Architecture: Physics-Informed Hybrid ML Models
Dec 16, 2025•Machine LearningArchitecture•12 min read
This entry documents our hybrid physics-ML architecture, inspired by Raissi et al. (2019) on Physics-Informed Neural Networks. The core insight: physics constraints prevent unreasonable predictions while ML corrects systematic biases.
The Hybrid Formula
y_final = y_physics + f_ML(x, y_physics)
Where y_physics is the physics-based baseline prediction (dispersion relation, shoaling, refraction) and f_ML is the ML residual correction model that learns systematic biases from historical data.
Why Hybrid?
- Physics constraints prevent unreasonable predictions (negative wave heights, impossible arrival times)
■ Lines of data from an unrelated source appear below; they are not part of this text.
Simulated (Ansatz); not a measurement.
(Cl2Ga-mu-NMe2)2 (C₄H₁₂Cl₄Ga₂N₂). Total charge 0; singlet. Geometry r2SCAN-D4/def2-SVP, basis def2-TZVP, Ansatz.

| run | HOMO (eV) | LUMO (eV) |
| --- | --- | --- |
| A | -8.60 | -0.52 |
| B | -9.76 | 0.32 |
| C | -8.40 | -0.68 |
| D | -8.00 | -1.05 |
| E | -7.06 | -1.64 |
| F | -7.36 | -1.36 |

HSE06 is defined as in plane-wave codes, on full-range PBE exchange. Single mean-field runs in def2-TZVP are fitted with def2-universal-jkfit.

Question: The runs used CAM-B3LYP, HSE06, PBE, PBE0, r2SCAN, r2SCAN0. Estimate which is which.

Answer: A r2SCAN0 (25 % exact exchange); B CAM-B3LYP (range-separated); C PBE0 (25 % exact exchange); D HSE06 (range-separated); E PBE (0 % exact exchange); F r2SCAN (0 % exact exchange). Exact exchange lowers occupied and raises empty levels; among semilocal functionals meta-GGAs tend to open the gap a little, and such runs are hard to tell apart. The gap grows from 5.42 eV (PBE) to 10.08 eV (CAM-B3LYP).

- ML corrects systematic biases that pure physics models miss (local bathymetry effects, station-specific errors)
- Better extrapolation to unseen conditions than pure ML
- Interpretable decomposition: users can see physics vs. correction contributions
Model Components
Our ensemble consists of five specialized components, each targeting a specific prediction task:
- Binary Classification (XGBoost): Surfability prediction with 300 estimators, max_depth=6
- Wave Height Regression (Random Forest): Residual correction targeting RMSE < 0.15m
- Wave Period Regression (Random Forest): Period prediction targeting RMSE < 0.5s
- Quality Score (Ordinal Classifier): 5-class surf quality from Flat to Excellent
- Uncertainty Estimation: Ensemble variance from tree prediction spread
Feature Engineering: 83 Hybrid Features
Features span eight categories, combining physical parameters with derived ML features:
- Source Wave (8): Hs, Tp, direction, steepness, spectrum width
- Propagation (9): Distance, bearing, alignment, travel time
- Bathymetry (4): Mean/min depth, gradient, shallow crossings
- Physics (5): Attenuation coefficient, period survival, exposure index
- Local Conditions (4): Shore wind speed and direction
- Tidal (12): Height, phase, spring/neap, currents, storm surge
- Temporal (3): Hour, day of week, month
- Spectral Partitions (28): Multi-modal sea state features (NEW)
Optimal Hyperparameters
n_estimators: 300
max_depth: 6
physics_weight: 0.3
min_samples_split: 5
min_samples_leaf: 2Cross-Validation Methodology
Time-series cross-validation prevents future-to-past data leakage:
- Time-Split CV with expanding window
- 24-hour gap period between train/test to prevent temporal leakage
- Lead-time stratified analysis: 6h, 12h, 18h, 24h, 36h, 48h horizons
- Performance tracked per buoy station for regional calibration
References
- Raissi, M., Perdikaris, P., & Karniadakis, G.E. (2019). Physics-Informed Neural Networks. Journal of Computational Physics.
- Karniadakis, G.E. et al. (2021). Physics-Informed Machine Learning. Nature Reviews Physics.
- Gneiting, T. & Raftery, A.E. (2007). Probabilistic Forecasting. Annual Review of Statistics.